Te Ārai Dunes
Size: 48 hectares
Te Ārai Dunes biodiversity focus area extends along the sand dunes on Tāmaki Makaurau / Auckland’s north-east coast from the regional boundary on Te Ārai beach to Poutawa Stream on Pākiri Beach, excluding Te Ārai headland.
This biodiversity focus area includes reserves administered by both the Department of Conservation and Auckland Council.
Te Ārai Dunes biodiversity focus area includes one of the largest active sand dune ecosystems (DN2) remaining in Tāmaki Makaurau. It adjoins the Pākiri Dunes biodiversity focus area to the south which continues on down this stretch of coastline.
Natural sand dune ecosystems are considered to be a national priority for protection due to the extensive modification of sand dunes around the country for coastal development and agriculture. Active sand dunes such as the Te Ārai Dunes have a regional threat ranking of Endangered.
Plant communities on active dunes are exposed to constant wind-blown sand and salt spray. Spinifex, a native sand-binding species, is the dominant species on the seaward face of the dunes, with large patches of shore bindweed and localised patches of pīngao.
Pohuehue and knobby club-rush are common on the inland side of the dune. There are also small freshwater seepages and a perched wetland in a seepage area with an interesting assemblage of vegetation.

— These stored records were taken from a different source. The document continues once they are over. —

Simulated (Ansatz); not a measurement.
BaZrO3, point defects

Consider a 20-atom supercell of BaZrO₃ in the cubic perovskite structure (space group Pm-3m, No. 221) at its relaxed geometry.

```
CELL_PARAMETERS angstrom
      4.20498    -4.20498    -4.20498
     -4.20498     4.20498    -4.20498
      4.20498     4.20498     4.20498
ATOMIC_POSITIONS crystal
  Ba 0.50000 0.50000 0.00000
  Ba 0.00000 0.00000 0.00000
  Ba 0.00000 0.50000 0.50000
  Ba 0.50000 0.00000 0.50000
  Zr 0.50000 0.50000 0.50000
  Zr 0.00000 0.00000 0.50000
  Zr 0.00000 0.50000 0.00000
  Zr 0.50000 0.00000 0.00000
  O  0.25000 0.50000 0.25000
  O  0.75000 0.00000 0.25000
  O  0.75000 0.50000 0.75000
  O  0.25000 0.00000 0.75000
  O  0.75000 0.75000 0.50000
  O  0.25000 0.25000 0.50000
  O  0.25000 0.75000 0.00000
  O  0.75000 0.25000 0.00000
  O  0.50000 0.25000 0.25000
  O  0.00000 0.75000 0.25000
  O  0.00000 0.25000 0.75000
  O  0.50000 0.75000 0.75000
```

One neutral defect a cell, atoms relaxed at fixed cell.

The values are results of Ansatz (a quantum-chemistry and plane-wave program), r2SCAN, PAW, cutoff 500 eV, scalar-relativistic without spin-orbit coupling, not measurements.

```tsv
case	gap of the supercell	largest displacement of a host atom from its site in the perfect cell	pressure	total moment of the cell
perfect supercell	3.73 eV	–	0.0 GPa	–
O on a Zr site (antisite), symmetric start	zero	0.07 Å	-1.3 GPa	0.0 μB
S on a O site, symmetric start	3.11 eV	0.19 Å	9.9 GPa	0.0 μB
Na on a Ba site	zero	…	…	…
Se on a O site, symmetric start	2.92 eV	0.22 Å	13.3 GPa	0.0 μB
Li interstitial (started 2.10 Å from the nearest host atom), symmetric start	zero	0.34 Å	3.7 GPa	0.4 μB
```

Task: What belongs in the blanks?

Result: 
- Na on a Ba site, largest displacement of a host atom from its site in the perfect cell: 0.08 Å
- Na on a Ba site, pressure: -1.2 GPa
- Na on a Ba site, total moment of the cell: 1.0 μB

The dunes and foreshore provide important habitat for threatened and common native bird species including:
- tūturiwhatu (New Zealand dotterel)
- tōrea pango (variable oystercatcher)
- taranui (Caspian tern).
Te Ārai and Pākiri beaches are some of only a few of the sites where tara iti (New Zealand fairy tern) nest. This species is highly threatened with extinction and is classified as Threatened – Nationally Critical.
Native skinks are found in the dunes, as well as a black morph of the katipo spider - another species considered to be at risk of extinction.